If the style carries out a Cartesian parody, this freedom from
desire may be the influence of Schopenhauer's or Dante's. (54)
Dante may also be influential as regards language and the already
mentioned signifier-signified relation, since for him
[t]o the concept of sign there always has to belong an only. Man
can only know deeper truth by means of signs, what is more, he is
not even able to express everything--for example the experience of
the mystic--with their help. (One of the basic traits of Danteian
poetics derives from here: the thematization of the "ineffable,"
the idiosyncratic allegorism of the attempt at uttering the in
"effable.") (55)
It also seems remarkable that in the passage from Dante's
Inferno which Janos Kelemen analyses (Inferno XIII) with respect to
references to language, "the state of suffering is identified with
the discord of voices and languages described in the scene. It is
important to emphasize the distinction: language here does not simply
express suffering, it is suffering itself." (56)
So is it in Watt. As discussed above, the realm of 'quid pro
quo' was already for Murphy a world to flee from. Watt has the same
experience but even more forcefully, his permutations show what is
possible in language, how with words he can try to find some meaning,
and how inevitably he has to fail with his method. Watt needs to get
close to Mr. Knott, "what Watt's cryptic words ... stress is
the desire for fusion with Knott." (57) He wishes to reach and
become that something beyond all thought, all language, that nothing,
probably, which is represented by Knott. Yet his thinking in language
will keep him far from that which is incomprehensible by means of
language. His suffering, his failure is in language, he understands Mr.
Knott only when he leaves him, after he stops thinking about him, only
when Mr. Knott becomes an absence for him. Because Mr. Knott, the end of
all Watt's desires, is absence, the freedom from the obligation of
presence. Mr. Knott is unrepresentable, that is why the method to reach
him can again only be indifference and the absence of desire.

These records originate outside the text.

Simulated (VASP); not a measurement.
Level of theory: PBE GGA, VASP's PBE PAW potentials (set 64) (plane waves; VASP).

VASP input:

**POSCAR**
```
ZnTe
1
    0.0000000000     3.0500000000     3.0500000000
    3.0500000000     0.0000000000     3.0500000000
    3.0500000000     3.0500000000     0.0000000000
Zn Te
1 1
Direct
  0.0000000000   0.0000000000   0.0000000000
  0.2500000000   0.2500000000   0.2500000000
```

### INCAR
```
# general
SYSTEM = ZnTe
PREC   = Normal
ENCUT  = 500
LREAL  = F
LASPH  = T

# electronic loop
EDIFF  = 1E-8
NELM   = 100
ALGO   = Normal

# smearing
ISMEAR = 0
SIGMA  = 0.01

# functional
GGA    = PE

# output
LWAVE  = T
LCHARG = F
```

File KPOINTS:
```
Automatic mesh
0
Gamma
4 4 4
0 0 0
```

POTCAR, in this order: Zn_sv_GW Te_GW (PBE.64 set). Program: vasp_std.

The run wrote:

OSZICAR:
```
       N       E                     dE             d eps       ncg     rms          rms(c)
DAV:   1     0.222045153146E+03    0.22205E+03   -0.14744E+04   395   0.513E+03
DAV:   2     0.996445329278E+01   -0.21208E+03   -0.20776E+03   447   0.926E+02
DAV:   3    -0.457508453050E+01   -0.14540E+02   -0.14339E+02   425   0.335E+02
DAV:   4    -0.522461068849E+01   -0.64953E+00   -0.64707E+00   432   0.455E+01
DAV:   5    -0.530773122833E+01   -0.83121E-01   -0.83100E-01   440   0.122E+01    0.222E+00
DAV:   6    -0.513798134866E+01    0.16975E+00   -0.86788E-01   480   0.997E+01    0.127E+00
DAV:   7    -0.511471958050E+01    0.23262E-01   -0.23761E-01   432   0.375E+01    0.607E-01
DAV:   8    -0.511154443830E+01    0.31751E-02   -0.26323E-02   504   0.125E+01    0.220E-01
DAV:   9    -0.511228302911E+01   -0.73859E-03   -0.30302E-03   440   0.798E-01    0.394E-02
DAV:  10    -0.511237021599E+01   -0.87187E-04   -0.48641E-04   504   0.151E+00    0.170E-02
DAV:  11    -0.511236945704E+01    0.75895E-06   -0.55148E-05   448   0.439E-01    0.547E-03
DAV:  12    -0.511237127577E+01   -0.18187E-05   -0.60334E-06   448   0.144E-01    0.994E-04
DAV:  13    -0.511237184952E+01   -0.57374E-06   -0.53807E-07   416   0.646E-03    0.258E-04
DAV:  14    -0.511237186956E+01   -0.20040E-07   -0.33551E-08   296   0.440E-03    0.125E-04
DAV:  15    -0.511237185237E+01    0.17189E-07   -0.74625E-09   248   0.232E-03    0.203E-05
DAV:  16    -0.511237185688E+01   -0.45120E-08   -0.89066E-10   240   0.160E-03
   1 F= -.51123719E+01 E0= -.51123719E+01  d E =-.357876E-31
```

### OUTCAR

It is certain, at least, that Watt is in need of another language,
"as he speaks in riddles, [he] seems to express the desire for
another tongue in which it would be possible to speak something other
than what is available in his original language." (58) As Watt was,
for more than a decade, the last prose work that Beckett wrote in
English, Watt's wish to go beyond language, to prove its utter
futility may even be regarded as reflecting Beckett's own feelings
at that time.
Already in Dream of Fair to Middling Women, a "pot-pourri of
volatile but irreconcilable elements, part-autobiography, part-fiction,
and part-looseleaf folder for any passing expressive gesture" (59)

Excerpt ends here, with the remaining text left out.